Those who can...........



I heard this from my friends' parents growing up. Both my parents were teachers so it hurt. I knew all too well that teachers didn't make a whole lot of money. We lived on a budget. Dad made sure we had a roof over our heads and the household bills were paid. He always set aside something for the future. Sometimes "our future" got spent on emergencies like doctor visits. Too many of those and the budget got really tight. Birthday parties were the worst because Mom always bought a hairbrush as the gift I gave at the party. At the time, she was a stay-at-home mom. She never exceeded the amount dad planned in the family's budget. "Everybody needs one," was her explanation although I knew it was because it was all we could spend.

Eventually, I outgrew the need for a 'party" to validate the passage of another year. Once I began paying my own bills, I grew to appreciate a new hairbrush.


As I look back at the things that truly impacted my life, I've come to appreciate good teachers. I remember the bad ones equally well, of course. The skinny old maid who taught geometry and either never knew or never cared that once we figured out how a "theorem" was supposed to look, we copied the format over and over, switching out a few words before turning each assignment in for a check mark in her grade book. Got an "A" in geometry...a third grader can do more with geometry skills than I"ll ever do.

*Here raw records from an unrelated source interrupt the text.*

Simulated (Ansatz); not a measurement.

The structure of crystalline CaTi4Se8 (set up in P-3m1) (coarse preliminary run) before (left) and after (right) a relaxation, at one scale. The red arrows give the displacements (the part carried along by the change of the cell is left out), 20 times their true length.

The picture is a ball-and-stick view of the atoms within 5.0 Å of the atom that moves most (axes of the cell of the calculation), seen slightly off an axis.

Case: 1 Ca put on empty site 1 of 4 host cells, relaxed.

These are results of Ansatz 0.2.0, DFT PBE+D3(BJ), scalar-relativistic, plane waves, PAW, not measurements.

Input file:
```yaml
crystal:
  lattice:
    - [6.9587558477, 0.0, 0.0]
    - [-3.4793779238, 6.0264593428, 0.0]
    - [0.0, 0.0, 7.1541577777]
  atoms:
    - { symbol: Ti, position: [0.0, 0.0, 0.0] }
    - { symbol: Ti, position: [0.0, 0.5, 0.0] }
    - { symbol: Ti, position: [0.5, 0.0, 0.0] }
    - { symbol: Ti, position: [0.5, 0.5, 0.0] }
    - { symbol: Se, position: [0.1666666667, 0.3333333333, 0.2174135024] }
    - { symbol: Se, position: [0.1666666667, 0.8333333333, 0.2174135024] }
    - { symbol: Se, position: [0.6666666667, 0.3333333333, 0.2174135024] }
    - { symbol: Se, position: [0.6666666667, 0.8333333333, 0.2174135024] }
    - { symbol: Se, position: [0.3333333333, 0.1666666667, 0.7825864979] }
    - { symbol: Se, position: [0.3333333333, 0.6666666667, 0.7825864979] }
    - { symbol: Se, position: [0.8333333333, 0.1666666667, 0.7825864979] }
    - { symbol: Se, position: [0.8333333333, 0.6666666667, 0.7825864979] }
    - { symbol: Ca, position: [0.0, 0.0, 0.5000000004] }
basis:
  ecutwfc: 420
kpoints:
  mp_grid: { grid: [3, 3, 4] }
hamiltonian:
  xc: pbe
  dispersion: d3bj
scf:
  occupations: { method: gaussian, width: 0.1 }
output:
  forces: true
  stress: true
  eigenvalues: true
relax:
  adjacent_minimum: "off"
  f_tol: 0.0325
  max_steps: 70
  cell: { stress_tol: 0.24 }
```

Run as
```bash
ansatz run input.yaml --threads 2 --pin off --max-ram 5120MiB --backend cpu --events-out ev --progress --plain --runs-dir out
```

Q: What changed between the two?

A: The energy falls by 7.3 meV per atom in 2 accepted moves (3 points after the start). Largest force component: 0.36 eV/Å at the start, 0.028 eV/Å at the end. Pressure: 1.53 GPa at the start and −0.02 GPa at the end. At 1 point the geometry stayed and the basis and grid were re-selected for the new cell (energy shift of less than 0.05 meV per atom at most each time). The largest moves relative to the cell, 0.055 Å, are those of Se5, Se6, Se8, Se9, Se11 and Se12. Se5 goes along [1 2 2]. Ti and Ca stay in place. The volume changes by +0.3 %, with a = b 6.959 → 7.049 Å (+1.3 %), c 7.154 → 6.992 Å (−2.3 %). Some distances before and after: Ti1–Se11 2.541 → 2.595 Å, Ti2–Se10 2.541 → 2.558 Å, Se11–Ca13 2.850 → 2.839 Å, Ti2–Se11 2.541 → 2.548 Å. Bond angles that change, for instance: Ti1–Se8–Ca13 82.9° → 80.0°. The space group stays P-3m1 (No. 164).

But there was another skinny old maid who taught Latin. Trust me. She cared what we learned. She cared THAT we learned. We translated Julius Caesar. The entire book. From Latin. We conjugated verbs. We did reports. We read books aloud in Latin in front of the classroom. And then told our classmates what we had read. We learned because that teacher cared that we learned. To this day, I can derive the meaning of almost any unknown word simply by thinking about the Latin root it is derived from. Talk about a blessing in the fields of science and agriculture.


Over the years, I've come to really appreciate Dad's version of that old saying:


"Those who can, teach.

Those who can't, do some other less significant work."